Friday, April 30, 2010

The Humility of Gratitude

I had originally filled this space with a description of the emotional roller coaster I've been on these last eight months. It dawned on me upon reading it that it was more a stream of conscious processing than a palatable story of my journey. In its stead, I'd like to, simply, summarize what I have learned:

The truth shall set you free.

"Truth" is perceived as positive, but we often forget that sometimes truth can be painful to hear or difficult to face. We often will go to great lengths to protect ourselves from the truth, including lying to ourselves and destroying relationships by lying to the people we love the most as a result. Looking at truth in this light, can you see how it might impede our freedom? Refusing to deal with some truths face to face leaves behind a path of destruction and stunts our ability to seek out and experience healing and necessary growth. Insisting on believing a lie creates patterns that keep us from attaining our goals or finding true fulfillment in our lives.

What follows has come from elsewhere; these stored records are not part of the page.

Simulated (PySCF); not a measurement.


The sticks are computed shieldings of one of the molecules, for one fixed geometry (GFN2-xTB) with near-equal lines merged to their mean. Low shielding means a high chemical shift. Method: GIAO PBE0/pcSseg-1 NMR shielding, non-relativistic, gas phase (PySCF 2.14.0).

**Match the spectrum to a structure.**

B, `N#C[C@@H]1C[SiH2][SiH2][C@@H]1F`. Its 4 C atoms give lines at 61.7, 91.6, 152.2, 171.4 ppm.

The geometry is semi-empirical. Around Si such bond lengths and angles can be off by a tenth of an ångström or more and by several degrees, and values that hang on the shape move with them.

I refused to believe many truths for many months (many years for that matter), and the healing I so desperately needed from the decisions of last year was minimized in my rational efforts to "move on". For the past couple of months, I have stood up against the tendency to make myself move on. I want to be free, and freedom is found only in facing - and dealing with - difficult truths. Only in coming to terms with truths about myself and truths about others can I extend the grace and forgiveness to myself and those who have hurt me. I feel, wholeheartedly, that forgiveness and grace is where my healing will actually come to fruition. But it is a process, and it requires time, intention, and commitment. There are no shortcuts, I realize that now.

So, guess what - I am still sad. Sometimes really, really sad. But my ability to breath it in, let it process, and breath it out has been instrumental in helping me to see the ways in which I am happy. Sometimes, really, really happy. I've stopped lying to myself (or at least I'm trying to) which means I'm painfully forced to take responsibility for my own actions. But there is a divine strength in my life that is allowing me to bear that burden and dripping hope back into my life a little more each day. I thought the truth would be unbearable, but I closed my eyes and jumped anyway. I don't know why I'm surprised that, while sad, it's tolerable and actually sometimes enlightening.

So, I am grateful for the pain. Do you hear that? Grateful. If I don't feel it I'm not learning anything. If I'm not introspective I'm not able to take the necessary time to pave the way to new relationships that are founded in truth and strengthened in honesty. Being aware of humility and gratitude in my tears is a very strange feeling, but proof every day that this Faith Experiment of mine is far from over.

Also, being grateful for sadness has made me more aware than ever of those times when I am happy. Just as I have brief moments of sorrow, I have found myself basking more and more in brief moments of acceptance (and sometimes even joy). I am blessed! With this mustard seed, hope, passion, and excitement are slowly being restored.

Tomorrow, I journey back to Africa (well, it was supposed to be today but that is another story). I head back to where I originally found the strength and closure I needed to move onto my life. This year I go in gratitude, seeking connection, community, and healing.

1 comment:

  1. I resonate with everything you say here, and am so glad (and proud) for your courage to say it in the moment it is taking place in you.
    Hooray for Amahoro and your part in it!